The shadow play of planets

Photo: SNS


The planet Mercury crossed the disc of the Sun, as viewed from Earth, on 11 November 2019. The event lasted for five and a half hours and could be seen from most parts of the world. Transit of a planet occurs when the planet moves directly through the path between the Earth and Sun.

This, naturally, can happen only with planets whose orbits are within the orbit of the Earth. Hence, in the Solar System, it can happen only with the planets, Venus and Mercury.

In the case of Mercury, the planet goes around the Sun once every 88 days. As the Earth also moves by the time Mercury comes round, it passes between the Earth and the Sun once every 116 days.

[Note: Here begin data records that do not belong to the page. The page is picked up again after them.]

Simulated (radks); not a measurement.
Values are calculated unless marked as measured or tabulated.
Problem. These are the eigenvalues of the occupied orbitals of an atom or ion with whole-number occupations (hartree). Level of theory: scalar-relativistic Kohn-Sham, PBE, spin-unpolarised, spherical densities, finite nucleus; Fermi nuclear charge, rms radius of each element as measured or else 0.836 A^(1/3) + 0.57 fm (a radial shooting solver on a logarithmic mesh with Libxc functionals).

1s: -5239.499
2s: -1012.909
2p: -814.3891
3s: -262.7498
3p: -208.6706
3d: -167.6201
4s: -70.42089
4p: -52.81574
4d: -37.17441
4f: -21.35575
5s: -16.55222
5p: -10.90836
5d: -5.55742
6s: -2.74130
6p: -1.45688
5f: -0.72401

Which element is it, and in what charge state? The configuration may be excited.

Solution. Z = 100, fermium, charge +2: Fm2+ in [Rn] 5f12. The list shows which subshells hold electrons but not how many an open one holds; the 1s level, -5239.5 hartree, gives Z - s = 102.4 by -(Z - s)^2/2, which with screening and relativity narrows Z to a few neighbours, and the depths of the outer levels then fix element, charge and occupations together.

However, as the plane of the orbit of Mercury is tilted, compared to that of Earth, the path of Mercury does not come between the Earth and Sun every time it goes past. The transit is thus a relatively rare event, just 13 or 14 in a century — the last was June 2016, and the next is expected in 2032.

Transits also occur with planets in orbit around distant stars. Even with our own Moon, a solar eclipse is a transit event. These events are useful because they give us a different view of celestial objects. We normally see these objects by the reflection of light that their mother star shines on them.

During a transit, what we see is the shadow of the object. In the case of distant planets, their reflected light is hardly visible in the glare of the mother star. It is hence only by the transit that they can be made out. This has now helped detect and estimate the orbit of thousands of planets around stars in remote parts of space.

Another use of a transit event, particularly within the Solar System, is that at just beyond the edges of the shadow, we can see light from the Sun that comes through the atmosphere of the planet.

Analysis of the light that comes through reveals things about the planet that cannot be made out by other means. But the first, and important use, which was made of transit events, however, was to determine the distance of Earth from the Sun.

The wonderful thing about the Solar System is that the distances of the planets from the Sun and the time they take to go around it are related by a simple mathematical relation — the closer the planet, the shorter the time of its year. It was with the help of this idea that it was confirmed, for instance, that Mercury and Venus are closer to the Sun than Earth, unlike the remaining planets, which are farther away. It was hence possible, once any one distance was known, to tell the distance of other planets from the Sun.

The quest was hence to find at least one distance — the earliest methods to discover anyone distance was by using the same method our pair of eyes tell the distance of daily things that we see around us.

As our eyes are a few inches apart, what one eye sees is not the same as what the other one sees. The brain is thus able to put together the images from the two eyes and work out the distances.

The first estimates of planetary distances were made in the same way, by sighting the planets from places as far apart as possible.

In 1672, Cassini and his partner, Richer, measured the angle of a sighting of the planet, Mars, to from Paris at one end of the Earth and the Cayenne Island in South America, at the other. A year later, Flamsteed made similar measurements but from the same place and one day apart, using the motion of the Earth for the separation.

From these sightings thousands of kilometres apart, they could hence work out the distance to Mars, and from this, the distance of Earth from the Sun. The distance they got was 87 million miles, which is quite close to the accepted figure of 93 million miles, or 150 million kilometres.

Transit of Venus: A century later, in June 1769, the transit of Venus gave astronomers the opportunity for a more accurate measurement.

In the case of a transit, the planet that is being viewed enters and exits the disk of the Sun a good few hours apart. The timing of transit depends on the parts of the Earth where the points of observation lie and the difference permits accurate calculation of the distance of the planet from Earth.

The quality of chronometers and telescopes had improved and the scientific community was more organised.

Teams were stationed at different parts of the globe and the observations brought together. It took till 1771 for the data to be analysed and the distance worked out was 95 million miles, a lot closer to the correct value than before.

We now have more sophisticated means of measuring distances, specifically Radar, which bounces a radio signal off the distant object and receives the echo. Unlike differences in millions of miles, we can now be correct to three parts in a billion — over 93 million miles, this works out to be something like 400 metres.

Now that we are sure of the distance to such a fine level of accuracy, it has become possible to make out changes in the distance. And it is found that the distance is gradually increasing. The increase is because the Sun is constantly losing energy and hence it’s mass, which allows the planets to move to larger orbits.

But the start was the first sighting of a transit, 250 years ago and every time transits happen, there are new experiments to test and refine what was seen the last time around.